Spokesman Mark Elliott said: "We are thrilled that the beavers have bred. The baby kits appear fit and healthy and the adults seem as if they are taking their parenting responsibilities very seriously. It tells us that the beavers are very much at home in this corner of Devon.

"The slowly expanding population of these wild animals will help us to gain valuable insights into beavers and their environment - both in terms of animal behaviour and any benefits and effects on the surrounding river system."

He also said they hope the population will expand further over the coming years.

"Beavers give birth to an average of three kits. If both mothers have given birth that could mean that there are now up to 15 beavers on the River Otter. Beavers are relatively slow breeders and it's possible that not all the kits will make it to adulthood. This means the expansion of their numbers during the coming years will be steady rather than rapid.

"The River Otter certainly has room for a slowly growing population. The kits present us with a unique opportunity to study the development of a beaver population in the English countryside."

Sam Bridgewater, Nature Conservation Manager for Clinton Devon Estates, said: "The birth of the kits is very exciting as it indicates that beavers can thrive in the lower River Otter. We still have much to learn about the impacts of an expanding beaver population on the Devon landscape.
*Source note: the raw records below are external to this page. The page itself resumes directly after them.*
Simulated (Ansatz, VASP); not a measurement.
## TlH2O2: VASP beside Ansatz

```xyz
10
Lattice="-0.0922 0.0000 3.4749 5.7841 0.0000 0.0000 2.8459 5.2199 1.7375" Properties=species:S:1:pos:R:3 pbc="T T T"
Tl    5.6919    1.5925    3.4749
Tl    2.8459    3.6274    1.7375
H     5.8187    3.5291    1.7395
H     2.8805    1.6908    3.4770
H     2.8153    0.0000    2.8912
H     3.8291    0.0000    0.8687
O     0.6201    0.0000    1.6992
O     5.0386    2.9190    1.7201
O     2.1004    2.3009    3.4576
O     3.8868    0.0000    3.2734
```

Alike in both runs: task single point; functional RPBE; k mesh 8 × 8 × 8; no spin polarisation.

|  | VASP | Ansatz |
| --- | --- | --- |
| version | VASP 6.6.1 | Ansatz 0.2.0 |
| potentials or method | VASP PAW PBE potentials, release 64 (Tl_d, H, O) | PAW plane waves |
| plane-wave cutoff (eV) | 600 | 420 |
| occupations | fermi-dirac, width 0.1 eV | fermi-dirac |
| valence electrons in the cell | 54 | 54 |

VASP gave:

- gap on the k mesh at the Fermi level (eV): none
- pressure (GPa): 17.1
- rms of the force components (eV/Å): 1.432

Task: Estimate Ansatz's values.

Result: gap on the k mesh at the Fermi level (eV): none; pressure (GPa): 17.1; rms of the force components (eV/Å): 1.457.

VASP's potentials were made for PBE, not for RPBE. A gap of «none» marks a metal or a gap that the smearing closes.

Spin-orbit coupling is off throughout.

"Although we know that beavers can improve the ecological health of rivers, we also know that their damming - particularly in upper catchment areas - and tree-felling behaviour can cause conflict.

"One of the key objectives of the partnership over the five year trial is to gather evidence to clarify the positive and negative impacts of this species and the management techniques that will likely be required in the future to minimise any detrimental impacts of an increasing population."